Yet parallel policy tools adopted by China to strengthen manufacturing capacity, scale up renewable energy, advance artificial intelligence and secure semiconductor supply chains are immediately branded “state capitalism” and falsely accused of distorting global market order. This glaring double standard exposes the core bias embedded in Western criticism: the objection is never state intervention itself, but the identity of the country wielding state policy to catch up economically and technologically.

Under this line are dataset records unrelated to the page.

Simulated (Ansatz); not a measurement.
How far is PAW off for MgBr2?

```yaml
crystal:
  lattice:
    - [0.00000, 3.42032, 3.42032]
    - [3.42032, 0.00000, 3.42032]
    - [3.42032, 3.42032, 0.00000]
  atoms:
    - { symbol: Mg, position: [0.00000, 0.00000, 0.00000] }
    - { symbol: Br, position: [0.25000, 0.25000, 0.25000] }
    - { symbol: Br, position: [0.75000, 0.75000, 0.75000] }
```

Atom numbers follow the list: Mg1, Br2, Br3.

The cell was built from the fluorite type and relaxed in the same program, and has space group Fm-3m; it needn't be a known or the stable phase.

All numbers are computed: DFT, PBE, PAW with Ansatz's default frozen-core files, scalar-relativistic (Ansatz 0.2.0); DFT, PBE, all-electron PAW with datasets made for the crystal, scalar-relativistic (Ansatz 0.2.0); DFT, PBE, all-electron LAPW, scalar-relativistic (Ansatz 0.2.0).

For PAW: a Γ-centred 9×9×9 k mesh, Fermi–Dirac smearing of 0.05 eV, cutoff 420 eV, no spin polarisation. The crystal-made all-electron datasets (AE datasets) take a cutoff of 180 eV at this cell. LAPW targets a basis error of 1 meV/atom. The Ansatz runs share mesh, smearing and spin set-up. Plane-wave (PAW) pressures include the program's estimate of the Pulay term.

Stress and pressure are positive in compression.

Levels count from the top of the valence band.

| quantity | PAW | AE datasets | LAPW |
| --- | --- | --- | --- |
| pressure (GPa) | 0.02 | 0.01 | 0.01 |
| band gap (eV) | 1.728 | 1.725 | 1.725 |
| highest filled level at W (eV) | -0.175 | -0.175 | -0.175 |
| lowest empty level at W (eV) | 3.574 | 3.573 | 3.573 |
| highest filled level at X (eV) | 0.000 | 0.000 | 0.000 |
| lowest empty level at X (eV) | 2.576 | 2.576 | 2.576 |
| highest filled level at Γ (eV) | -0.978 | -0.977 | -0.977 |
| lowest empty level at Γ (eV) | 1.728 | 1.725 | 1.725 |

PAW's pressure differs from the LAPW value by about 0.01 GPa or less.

Fundamental Institutional Divide: Socialist Market Economy vs. Western State Capitalism
A critical institutional distinction must be clarified to dismantle this misleading label. Western-style state capitalism operates within a system dominated by private capital, where state policy ultimately serves the interests of wealthy corporate monopolies. By contrast, China’s socialist market economy takes public ownership as the mainstay, with diverse forms of ownership developing side by side. All state planning and regulatory intervention in China prioritizes broad public interests, poverty alleviation and shared prosperity, rather than private capital gains. This fundamental difference in ownership and developmental objectives invalidates the Western attempt to lump China’s system under the “state capitalism” umbrella.
Continuous Market Reforms and High-Standard Opening-up in China
Contrary to Western stereotypes, China has consistently deepened market-oriented reforms and expanded high-standard opening-up while refining state regulatory frameworks. Far from closing its market to global investors, China has steadily loosened foreign investment access: the negative list restricting foreign investment was cut from 117 sectors in 2022 to 106 sectors by 2025, unlocking broader foreign participation across manufacturing and service industries.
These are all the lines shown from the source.